Step 1: Determine if process of assigning treatment is rule-based

In order to join the AIG program, students have to score 75 points or more on the AIG test in 6th grade. Students who score less than 75 are not eligible for the program. Since we have a clear 75-point rule, we can assume that the process of participating in the AIG program is rule-based.

Step 2: Determine if the design is fuzzy or sharp

Since we know that the program was applied based on a rule, we want to next figure out how strictly the rule was applied. The threshold was 75 points on the test—did people who scored 73 slip into the AIG program, or did people who scored 80 not show up to the program? The easiest way to do this is with a graph, and we can get exact numbers with a table.

ggplot(aig_program, aes(x = test_score, y = aig, color = aig)) +
  # Make points small and semi-transparent since there are lots of them
  geom_point(size = 0.5, alpha = 0.5) + 
  # Add vertical line
  geom_vline(xintercept = 75) + 
  # Add labels
  labs(x = "AIG test score", y = "Participated in AIG program") + 
  # Turn off the color legend, since it's redundant
  guides(color = FALSE)

This looks pretty sharp—it doesn’t look like people who scored under 75 participated in the program. We can verify this with a table. There are no people where test_score is greater than 75 and aig is false, and no people where test_score is less than 75 and aig is true.

aig_program %>% 
  group_by(aig, test_score >= 75) %>% 
  summarize(count = n())
## # A tibble: 2 x 3
## # Groups:   aig [2]
##   aig   `test_score >= 75` count
##   <lgl> <lgl>              <int>
## 1 FALSE FALSE                346
## 2 TRUE  TRUE                 654

This is thus a sharp design.

Step 3: Check for discontinuity in running variable around cutpoint

Next we need to see if there was any manipulation in the rating or running variable—maybe lots of people bunched up around 75 because of how the test was graded (i.e. teachers wanted to get students into the program so they bumped people up from 70 to 76). We can do this a couple different ways. First, make a histogram of the running variable (test scores) and see if there are any big jumps around the threshold:

ggplot(aig_program, aes(x = test_score, fill = aig)) +
  geom_histogram(binwidth = 2, color = "white") + 
  geom_vline(xintercept = 75) + 
  labs(x = "AIG test score", y = "Count")

Here it looks like there might be a jump around the cutoff—there’s a visible difference between the height of the bars right before and right after the 75-point threshold. But is that difference statistically significant? To test that, we can do a McCrary density test (explained on pp. 185-86 of Causal Inference: The Mixtape). This puts data into bins like a histogram, and then plots the averages and confidence intervals of those bins. If the confidence intervals of the density lines don’t overlap, then there’s likely something systematically wrong with how the test was scored (i.e. too many people getting 76 vs 74). If the confidence intervals overlap, there’s not any significant difference around the threshold and we’re fine.
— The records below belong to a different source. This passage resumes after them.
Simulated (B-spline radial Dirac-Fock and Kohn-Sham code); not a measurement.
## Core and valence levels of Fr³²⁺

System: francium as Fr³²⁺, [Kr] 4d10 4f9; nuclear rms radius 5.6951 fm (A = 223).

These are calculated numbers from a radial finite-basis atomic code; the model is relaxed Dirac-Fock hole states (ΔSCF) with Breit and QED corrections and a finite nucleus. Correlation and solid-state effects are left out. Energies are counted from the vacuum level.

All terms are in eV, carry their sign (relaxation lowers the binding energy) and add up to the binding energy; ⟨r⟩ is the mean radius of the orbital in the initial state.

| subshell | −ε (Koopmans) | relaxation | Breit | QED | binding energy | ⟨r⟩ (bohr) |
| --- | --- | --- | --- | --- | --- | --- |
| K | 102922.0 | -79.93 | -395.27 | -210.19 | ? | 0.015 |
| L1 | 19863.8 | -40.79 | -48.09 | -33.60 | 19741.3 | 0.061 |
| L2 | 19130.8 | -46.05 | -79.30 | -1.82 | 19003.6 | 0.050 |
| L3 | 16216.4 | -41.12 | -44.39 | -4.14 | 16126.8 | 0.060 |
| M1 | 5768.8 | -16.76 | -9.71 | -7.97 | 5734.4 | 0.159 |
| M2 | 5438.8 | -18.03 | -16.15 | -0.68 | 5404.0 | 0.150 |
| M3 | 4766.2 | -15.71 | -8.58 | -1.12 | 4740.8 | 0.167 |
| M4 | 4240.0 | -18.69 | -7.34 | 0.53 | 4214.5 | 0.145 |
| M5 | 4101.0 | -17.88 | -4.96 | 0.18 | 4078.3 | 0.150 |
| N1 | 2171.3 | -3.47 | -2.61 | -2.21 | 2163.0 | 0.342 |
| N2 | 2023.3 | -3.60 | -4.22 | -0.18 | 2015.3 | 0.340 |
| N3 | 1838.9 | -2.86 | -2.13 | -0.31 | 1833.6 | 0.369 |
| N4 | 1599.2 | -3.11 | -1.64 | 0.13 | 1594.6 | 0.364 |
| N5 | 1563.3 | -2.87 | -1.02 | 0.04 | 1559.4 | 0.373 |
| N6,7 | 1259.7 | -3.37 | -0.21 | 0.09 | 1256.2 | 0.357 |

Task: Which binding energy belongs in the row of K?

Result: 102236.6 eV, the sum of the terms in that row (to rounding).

# The syntax for rdplotdensity is kinda wonky here. You have to specify rdd,
# which calculates the binned density of your running variable (and you have to
# give it the cutpoint as c = whatever), and then you have to specify x, which
# is the variable that goes on the x axis. In this case (and all cases?) it's
# the same variable, but this function makes you specify it twice for whatever
# reason. The type argument tells the plot to show both points and
# lines---without it, it'll only show lines
#
# Also, notice this aig_program$test_score syntax. This is one way for R to
# access columns in data frames---it means "use the test_score column in the
# aig_program data frame". The general syntax for it is data_frame$column_name
#
# Finally, notice how I assigned the output of rdplotdensity to a variable named
# test_density. In theory, this should make it show nothing---all the output
# should go to that object. Because of a bug in rdplotdensity, though, it will
# show a plot automatically even if assigning it to a variable. If we don't
# assign it to a variable you'll see two identical plots when knitting, which is
# annoying. So we save it as a variable to hide the ouput, but get the output
# for a single plot anyway. Ugh.
test_density <- rdplotdensity(rdd = rddensity(aig_program$test_score, c = 75), 
                              X = aig_program$test_score, 
                              type = "both")  # This adds both points and lines

Based on this plot, there’s no significant difference in the distribution of test scores around the cutpoint. We’re good.

Step 4: Check for discontinuity in outcome across running variable

Now that we know this is a sharp design and that there’s no bunching of test scores around the 75-point threshold, we can finally see if there’s a discontinuity in final scores based on participation in the AIG program. Plot the running variable on the x-axis, the outcome variable on the y-axis, and color the points by whether they participated in the program.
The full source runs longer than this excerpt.